Proverbs 15: Guard Your Tongues
“The soothing tongue is a tree of life, but a perverse tongue crushes the spirit.”
Proverbs 15:4 NIV
Our words have consequences. They can be life giving or they can be destructive. Either way, our words carry weight and influence, and we need to be mindful as we interact with others as husbands, fathers, brothers, sons, uncles, friends, colleagues, etc. A few months ago during a heated discussion (argument) with my wife, I said something that rocked her to the core. I used my words to attack her character, her values, and her integrity. I did not point out something she did. I questioned the essence of who she is.
In doing so, I made her question my love for her and my commitment to our marriage. In that moment, I took away the comfort and confidence that she had in our relationship. My words stirred up old insecurities she had about herself. I’m supposed to love her the way Christ loves the church. Yet, I approached her from a place of judgment and not one of love and grace.
I told my wife that I thought she was a horrible person
. I did not/do not mean it. I could say I was being defensive, had a bruised ego, or whatever lame excuse I can think of. It doesn’t matter because I crossed the line, and I doubled down when she asked me if I really meant it. Of course I did not mean it, but I was set on winning the argument, so I repeated those words to her. may have won that argument, but I’ve lost so much more.
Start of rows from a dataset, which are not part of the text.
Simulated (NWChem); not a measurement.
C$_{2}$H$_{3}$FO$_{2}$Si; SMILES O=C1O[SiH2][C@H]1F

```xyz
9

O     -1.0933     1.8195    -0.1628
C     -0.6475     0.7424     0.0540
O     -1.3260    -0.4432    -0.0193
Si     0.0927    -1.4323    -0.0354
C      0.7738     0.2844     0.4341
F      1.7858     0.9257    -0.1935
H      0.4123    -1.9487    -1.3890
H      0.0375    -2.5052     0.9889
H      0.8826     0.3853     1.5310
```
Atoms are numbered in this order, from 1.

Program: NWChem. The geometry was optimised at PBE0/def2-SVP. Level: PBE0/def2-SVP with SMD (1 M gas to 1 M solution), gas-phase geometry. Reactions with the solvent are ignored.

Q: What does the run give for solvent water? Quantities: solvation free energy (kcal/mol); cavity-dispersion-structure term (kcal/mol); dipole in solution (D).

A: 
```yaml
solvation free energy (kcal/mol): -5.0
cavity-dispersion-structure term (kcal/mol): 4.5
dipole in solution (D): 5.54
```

I said that several months ago, and I cannot tell you how many times she has brought that up to me. My words created doubt. Over the last few months, she has asked me repeatedly, “How can I love someone who I think is a horrible person?” I’ve made the love of my life question my love for her because of something I said to win an argument. My words have made my wife question her character. She has said to me, “If her husband who loves her unconditionally thinks I’m a horrible person, then maybe I am.” That one is a gut punch. I’m working everyday to let her know how wonderful she is; however, in the back of her mind, the negative thoughts linger. She’s not sure if I really mean the positive things I say.
Today’s Training: Be careful with your words; they carry great power. Use them to build up the people around you, not tear them down. When you are in a heated moment, ask God to intervene so that you do not say something perverse and crush the other person’s spirit.